Perhaps the error was in reinstating into power the very same bloc that dominated the pre-authoritarian clientilist State. Perhaps the blunder was in the return to State strategies that employed both discursive and actual violence that muffled alternative voices in the ground. Or did we perhaps commit a mistake in waging the Revolution, as it was just a blanket of fictitious hopefulness for the country? Reverting to the final explanation is dangerous: it invites the notion that revolutions are mere fantasy formations conjured out of thin air—a transitory drug that sterilizes dismal conditions in order to prepare for a bigger, brighter future where there can no longer be any faults. This perspective snatches away the interwoven narratives, experiences and struggles that lead up to a political revolution. Moreover, it relegates the animating spirit of revolutionary action into a mere mechanism of governmentality. In defining revolutions as such, we are courting the specters of anti-democracy—its ethereal charm, its powerful guarantees, its poisonous evocation of ungrounded victory—back into the polity. In contrast to all of these, revolutions are political encounters, exchanges, and even opposition by warm bodies in the public space.
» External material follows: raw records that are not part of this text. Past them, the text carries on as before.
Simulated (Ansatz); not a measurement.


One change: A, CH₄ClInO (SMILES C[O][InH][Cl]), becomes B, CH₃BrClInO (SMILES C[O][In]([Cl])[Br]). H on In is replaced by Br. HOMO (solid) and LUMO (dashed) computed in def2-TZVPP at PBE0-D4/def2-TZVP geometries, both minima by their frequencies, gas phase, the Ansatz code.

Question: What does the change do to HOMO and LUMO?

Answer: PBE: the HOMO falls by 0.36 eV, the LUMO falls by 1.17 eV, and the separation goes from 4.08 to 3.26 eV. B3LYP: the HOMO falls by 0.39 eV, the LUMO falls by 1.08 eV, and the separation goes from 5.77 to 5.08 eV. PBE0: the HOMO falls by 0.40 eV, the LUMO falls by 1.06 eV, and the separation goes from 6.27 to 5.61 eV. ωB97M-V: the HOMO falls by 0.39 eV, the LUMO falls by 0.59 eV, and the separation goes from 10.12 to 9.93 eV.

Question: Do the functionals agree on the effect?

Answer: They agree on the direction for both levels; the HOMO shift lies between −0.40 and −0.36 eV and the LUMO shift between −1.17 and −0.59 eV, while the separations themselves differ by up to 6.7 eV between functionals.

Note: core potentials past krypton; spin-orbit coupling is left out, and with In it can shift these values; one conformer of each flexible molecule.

In retrieving the spirit of the democratic revolution and allocating it to our own political topography, there is a supplemental need to reappraise our notions of hope and change. A metaphysics for these concepts is inspiring and a good critical juncture at best, but if we leave them hanging within the ranks of collective highfalutin phantasmagoria we betray the struggle purportedly waged in the name of politics. Freedom and democracy are far from empty words: they are charged with the baggage of history and a responsibility for the future. What is asked from us by the active reminder of our revolutionary past is a response in the form of a politics for hope—one that harks back to the past either to ensure that unfreedom will never happen again or to learn valuable lessons from it; one that toils with and for others at the present; and one that commits itself to a future that does not dictate a singular end. The radical democratic spirit solicits much from the ethos of revolutions (though not exclusively); hence, our commitments for democracy must go beyond the realm of attitudes and structures that coddle us from the ruggedness of genuine political life so that we may bring about a transformation of the very processes that shape our constitution as individuals and as a people.
See? She is critical minus the self-loathing. Substantial. Maybe a little difficult to read. And she doesn't make tautological explanations that essentially say - you're stupid because you're dumb!
My greatest pet peeve is writing with a sneer. Some people are able to carry it off because they're brilliant. Some just make me want to roll my eyes. Oh lordy, why do I have to suffer such affront. But hey, the web allocates space for bad prose and even worse political analysis. It is a democracy so all sorts are welcome. Now if only the voices amplified spoke on behalf those who can't and not waste space screaming you're stupid because you're dumb!
2 comments:
"highfalutin phantasmagoria"
It sounds to me like she just wants to sling around SAT words. This makes her incredibly ignorant.
its a common term in postmodern and critical theory literature.